God’s faithfulness has no limits. “Your lovingkindness, O Lord, extends to the heavens, Your faithfulness reaches to the skies” (Psalm 36:5). “Your faithfulness continues throughout all generations” (Psalm 119:90).

Let’s not forget that, unlike us, everything God sets out to do, He does: “Truly I have spoken; truly I will bring it to pass. I have planned it, surely I will do it” (Isaiah 46:11). “The counsel of the Lord stands forever, the plans of His heart from generation to generation” (Psalm 33:11).

This truth greatly impacted Thomas Chisholm (1866 –1960). He, like Abraham Lincoln, was born in a log cabin in Kentucky. When he was a young man, he surrendered his life to Jesus Christ.
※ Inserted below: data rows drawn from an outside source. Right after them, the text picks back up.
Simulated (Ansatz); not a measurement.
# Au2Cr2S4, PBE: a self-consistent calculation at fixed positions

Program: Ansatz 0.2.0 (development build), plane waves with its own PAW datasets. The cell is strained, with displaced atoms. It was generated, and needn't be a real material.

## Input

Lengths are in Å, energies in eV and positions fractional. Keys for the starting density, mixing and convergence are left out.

His health was never very good, and he was only able to hold down a few jobs. Even though his life was often difficult, Thomas Chisholm wrote over 1,200 Christian poems. He drew great encouragement from one of his favorite Bible passages: Lamentations 3:21-25 “This I recall to my mind, therefore I have hope. The Lord’s lovingkindnesses indeed never cease, for His compassions never fail. They are new every morning; great is Your faithfulness. ‘The Lord is my portion,’ says my soul, therefore I have hope in Him’ The Lord is good to those who wait for Him, to the person who seeks Him.

Those words inspired Thomas Chisholm to write the famous song “Great is Thy Faithfulness.” He wrote it a full thirty years after he started following Christ. In spite of all he had gone through, he could still write eloquently of God’s faithfulness. That song was relatively unknown until George Beverly Shea sang it in many of the Billy Graham Crusades.

Have you discovered God’s faithfulness? We all could use a reliable friend, and I’m so glad I found one in Jesus Christ. “You are My friends if you do what I command you. No longer do I call you slaves, for the slave does not know what his master is doing; but I have called you friends, for all things that I have heard from My Father I have made known to you” (John 15:14-15).

I don’t know what I would do without Him! “Let us hold fast the confession of our hope without wavering, for He who promised is faithful (Hebrews 10:23).